Monday, November 23, 2015

My letter to the Philadelphia Inquirer re: Learn Economic Nonsense from the Fed



Re: Fed to help teachers learn finance

Dear Sirs:
Here is what the Fed will teach about money and finance:

Lesson #1: Print money
Lesson #2: Print more money
Lesson #3: Print even more money

Here is a quote from Mr. Bill Martin, a high school teacher who has taken many Fed classes:

"We hook the students with questions about the $100,000 bill," he said: "Where does money come from? It's created by lending. You take some of that $100,000 bill, lend it at an interest rate, say, to 100 people, and they grow a business and it becomes $200,000. That's how wealth is created. Growth doesn't happen unless lenders lend. You borrow to grow, and then pay it back with interest."

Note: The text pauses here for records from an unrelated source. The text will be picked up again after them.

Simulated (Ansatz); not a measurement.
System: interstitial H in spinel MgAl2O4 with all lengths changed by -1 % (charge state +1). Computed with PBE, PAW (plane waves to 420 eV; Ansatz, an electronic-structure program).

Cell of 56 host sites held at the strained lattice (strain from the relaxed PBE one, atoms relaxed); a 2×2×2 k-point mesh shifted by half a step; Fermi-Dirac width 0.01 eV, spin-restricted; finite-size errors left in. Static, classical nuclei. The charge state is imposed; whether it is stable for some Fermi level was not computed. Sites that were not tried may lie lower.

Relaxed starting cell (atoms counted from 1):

It's magic! (Or is it?) If banks can create $100,000 of wealth at the stroke a pen (by lending), why can't you or I do the same thing? We print $100,000 on our personal copiers and lend it at interest. Voila! Instant wealth!

Pardon me if I do not believe this nonsense. Wealth is created by hard, smart work, plus saving to build capital. It is not created at the stroke of a pen or from the rollers of a printing press.
 

Thursday, November 12, 2015

Another socialist EU proposal to reward irresponsibility

From today's Open Europe news summary:

Commission eyes jointly funded Eurozone deposit guarantee scheme

The Financial Times reports that, according to leaked documents seen by the paper, the Commission is planning to create a Eurozone Deposit Guarantee Scheme, which would initially support national schemes but eventually replace them with a fully mutualised system by 2024. The move is strongly opposed by Germany, which is currently the only Eurozone state to have a fully funded deposit guarantee scheme, as required by EU law.
 
 
Despite the fact that centralization of money and banking regulation at the EU has led to nothing more than an increase in member state transfer payments funded by debt, the EU Commission continues business as usual. It is blind to the consequences of its actions and desires a steady march toward a European super state.
 
Germany must leave the European Monetary Union before these new laws come into existence. Its national wealth is being stolen by back door policies such as this. Furthermore, it is not in Europe's long term interest to have Germany's wealth destroyed. Germany needs to regain control of its own economy and can do so only by regaining control of its own money and banking system. This is not abandoning Europe but saving Europe from itself. Without German guarantees the rest of Europe would be forced to abandon the worst of their socialist policies. The best role for Germany is to set a good fiscal and monetary example for the rest of the EU (plus the US and the rest of the world) to emulate.